Or, to put it another way
LORELAI: There’s a cat on my doorstep.
RORY: Well, that’s better than a bun in your oven.
LORELAI: It’s just sitting there, staring at me, like he knew this moment was coming. It’s still there. Why is it still there?
RORY: Mom, it’s a stray. It’s passing through. It’s hanging out. Relax. Move away from the window and go back to bed.
LORELAI: It’s not fair. We just broke up. It just happened. I’m still young. It’s still possible that I’m gonna have a successful relationship. You don’t know. My eggs are still viable.

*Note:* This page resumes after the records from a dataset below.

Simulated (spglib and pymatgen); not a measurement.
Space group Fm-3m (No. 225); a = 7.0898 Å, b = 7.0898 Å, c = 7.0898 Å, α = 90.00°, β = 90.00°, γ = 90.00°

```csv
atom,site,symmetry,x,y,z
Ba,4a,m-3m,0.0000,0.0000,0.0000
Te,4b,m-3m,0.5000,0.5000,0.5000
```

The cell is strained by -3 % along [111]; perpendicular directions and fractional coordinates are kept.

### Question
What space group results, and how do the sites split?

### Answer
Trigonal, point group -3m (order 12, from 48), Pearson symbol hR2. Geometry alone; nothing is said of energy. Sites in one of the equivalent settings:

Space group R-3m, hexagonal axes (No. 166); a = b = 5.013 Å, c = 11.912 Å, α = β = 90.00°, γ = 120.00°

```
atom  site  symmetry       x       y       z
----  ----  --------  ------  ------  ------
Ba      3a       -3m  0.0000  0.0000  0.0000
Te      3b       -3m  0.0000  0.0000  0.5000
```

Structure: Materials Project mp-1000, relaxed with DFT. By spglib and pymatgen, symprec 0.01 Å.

RORY: Are you yelling at me or the cat?
LORELAI: The cat. I think he flipped me off with his tail. I’m Babette.
RORY: Babette’s not single.
LORELAI: Whose side are you on? Circle the wagons.
RORY: Sorry.
LORELAI: Everyone knows. They can see it in my face. “She’s single again. She couldn’t make it work again. She picked the wrong guy again.” [to cat] Hey, do not lick yourself in front of me.
RORY: Mom, I need you to get a grip. You’re tired, you’re stressed out, and you’re not seeing things clearly.
LORELAI: Oh, my God!
RORY: What?
LORELAI: There are two of them. They’re not even easing me into this, those bastards. I give up. I guess I need to start collecting newspapers and magazines, find a blue bathrobe, lose my front teeth.
RORY: Well, obviously, you’ve got a busy day ahead of you, so I’m gonna let you go.